Baghdadi said security at the up-market hotel was tight, with all entrances guarded by intelligence agents, and no journalists allowed access to the building.
The experts have about nine months to complete the task, which has been endorsed by a U.N. Security Council resolution that calls for Syria's chemical stockpile to be eliminated by mid-2014. It is the shortest deadline that experts from the Organization for the Prohibition of Chemical Weapons have ever faced in any nation, and their first mission in a country at war.
Upon arrival in Damascus, the inspectors were expected to meet with Foreign Ministry officials later Tuesday.
Experts at The Hague, where the OPCW is based, said Sunday the inspectors' priority was to achieve the first milestone of helping Syria scrap its ability to manufacture chemical weapons by a Nov. 1 deadline, using every means possible.
That may include smashing mixing equipment with sledgehammers, blowing up delivery missiles, driving tanks over empty shells or filling them with concrete, and running machines without lubricant so they seize up and become inoperable.

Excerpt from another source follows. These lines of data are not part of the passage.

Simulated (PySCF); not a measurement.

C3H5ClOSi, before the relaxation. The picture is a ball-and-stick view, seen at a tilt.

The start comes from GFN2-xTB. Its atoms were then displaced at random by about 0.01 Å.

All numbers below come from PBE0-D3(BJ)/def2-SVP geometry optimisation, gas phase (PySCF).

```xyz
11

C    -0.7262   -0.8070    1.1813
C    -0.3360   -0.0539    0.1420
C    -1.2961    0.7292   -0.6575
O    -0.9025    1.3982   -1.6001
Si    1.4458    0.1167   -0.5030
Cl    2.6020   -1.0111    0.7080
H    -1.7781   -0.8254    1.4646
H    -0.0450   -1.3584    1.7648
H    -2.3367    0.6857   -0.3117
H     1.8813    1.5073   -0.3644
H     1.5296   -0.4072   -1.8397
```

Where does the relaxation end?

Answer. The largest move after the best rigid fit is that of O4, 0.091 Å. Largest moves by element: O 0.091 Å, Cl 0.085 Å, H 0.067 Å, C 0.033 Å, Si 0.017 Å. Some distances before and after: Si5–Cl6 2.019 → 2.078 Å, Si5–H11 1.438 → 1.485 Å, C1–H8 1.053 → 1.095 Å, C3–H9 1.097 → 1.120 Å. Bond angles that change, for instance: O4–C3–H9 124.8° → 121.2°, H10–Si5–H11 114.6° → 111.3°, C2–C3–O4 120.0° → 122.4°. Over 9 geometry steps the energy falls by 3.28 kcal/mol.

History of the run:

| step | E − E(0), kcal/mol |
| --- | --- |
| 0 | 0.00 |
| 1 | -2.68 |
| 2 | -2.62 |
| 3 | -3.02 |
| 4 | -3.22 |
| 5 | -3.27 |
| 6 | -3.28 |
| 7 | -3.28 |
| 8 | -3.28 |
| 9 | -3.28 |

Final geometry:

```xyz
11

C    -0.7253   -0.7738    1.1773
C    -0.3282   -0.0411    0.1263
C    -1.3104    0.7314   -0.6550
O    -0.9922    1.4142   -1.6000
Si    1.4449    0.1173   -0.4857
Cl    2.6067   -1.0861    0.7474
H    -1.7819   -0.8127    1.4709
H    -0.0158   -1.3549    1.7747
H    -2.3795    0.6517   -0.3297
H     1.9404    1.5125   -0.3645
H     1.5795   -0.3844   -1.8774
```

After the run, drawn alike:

Some of the inspectors will be double-checking Syria's initial disclosure of what weapons and chemical precursors it has and where they are located. Others will begin planning the logistics for visits to every location where chemicals or weapons are stored.
Within a week, a second group of inspectors is scheduled to arrive - fewer than 100 combined - and form teams that will fan out to individual sites.
Their routes are secret - both for their safety and because Syria has the right not to reveal its military secrets, including base locations.